It is definitely passé to hype up the threat of alternative investments, and I don't believe these businesses are ominous, but the leverage that is used for their operations is troubling. To loosely paraphrase Warren Buffett, many great fortunes were squandered due to leverage - leverage being borrowed money.

Long ago, fractures would appear in certain sectors of the economy that did not spread, but the global debt market is material to us all. One immediate effect is the weakness of the US dollar, which is partially depressed due to the uncertainty of the scope of the subprime loan crisis. A weak dollar is something we all feel in the GCC.
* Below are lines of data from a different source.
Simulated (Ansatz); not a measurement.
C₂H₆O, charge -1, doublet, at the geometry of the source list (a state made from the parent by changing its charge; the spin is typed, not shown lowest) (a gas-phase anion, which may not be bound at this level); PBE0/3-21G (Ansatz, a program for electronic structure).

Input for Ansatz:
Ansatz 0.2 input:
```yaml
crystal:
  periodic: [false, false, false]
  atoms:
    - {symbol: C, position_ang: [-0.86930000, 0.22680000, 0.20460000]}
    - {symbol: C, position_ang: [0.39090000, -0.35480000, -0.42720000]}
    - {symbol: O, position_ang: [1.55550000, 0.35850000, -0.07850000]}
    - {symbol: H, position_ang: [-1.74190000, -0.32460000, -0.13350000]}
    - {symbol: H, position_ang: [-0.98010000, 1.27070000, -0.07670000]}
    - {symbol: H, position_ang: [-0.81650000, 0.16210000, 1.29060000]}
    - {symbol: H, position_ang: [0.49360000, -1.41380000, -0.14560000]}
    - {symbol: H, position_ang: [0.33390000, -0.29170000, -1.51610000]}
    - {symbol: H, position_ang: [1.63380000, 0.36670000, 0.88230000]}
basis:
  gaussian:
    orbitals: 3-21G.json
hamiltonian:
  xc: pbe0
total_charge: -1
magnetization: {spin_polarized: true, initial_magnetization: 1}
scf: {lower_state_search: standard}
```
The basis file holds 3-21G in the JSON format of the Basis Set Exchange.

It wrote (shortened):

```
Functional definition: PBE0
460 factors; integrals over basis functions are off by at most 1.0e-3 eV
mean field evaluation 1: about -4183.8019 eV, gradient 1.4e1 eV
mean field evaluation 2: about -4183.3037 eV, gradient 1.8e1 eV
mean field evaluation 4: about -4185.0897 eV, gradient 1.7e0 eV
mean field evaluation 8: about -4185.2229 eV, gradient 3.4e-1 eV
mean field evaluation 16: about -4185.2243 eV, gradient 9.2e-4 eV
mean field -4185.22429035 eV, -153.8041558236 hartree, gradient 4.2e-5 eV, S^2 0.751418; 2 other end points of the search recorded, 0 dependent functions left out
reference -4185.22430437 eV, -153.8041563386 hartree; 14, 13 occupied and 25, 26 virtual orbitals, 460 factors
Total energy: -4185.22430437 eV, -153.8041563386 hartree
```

A weak bond market also makes buyout deals more difficult to complete, and for companies to raise capital. Two recent bond offerings show that the market is softening: Kia Motors canceled a US$500m bond sale, and a Dutch company has postponed the sale of US$650m in notes. This affects stock markets which have received a lift from companies that go private.

While most of us probably ignore bond benchmarks (yield spreads, LIBOR), these realities care about us. Increased interest rates, reevaluated currencies, and fledgling equity markets affect us all, and these are all interlinked with the actions of highly leveraged investment companies and unintended failures of financial innovations.

There are historical precedents. The 80s were dominated by leverage and junk bonds, and resulted in the collapse of savings and loans institutions which were heavily invested in risky securities. The bailout cost US taxpayers US$140bn.

Of course that was more than just leverage, there was malfeasance. Yet the cause and effects of such downturns are eerily similar. Very smart men shun the traditional norms of investment, overextend themselves, and fall. Investors examine the remains and realise the limits of their sophistication. Somehow, the losses are exacerbated and institutions (and governments) need to step in to deter an all out collapse. Just as risk is spread through financial engineering, bailout costs are spread to the population at large. There is a cost to unchecked leverage. Sooner or later, we all might have to foot the bill.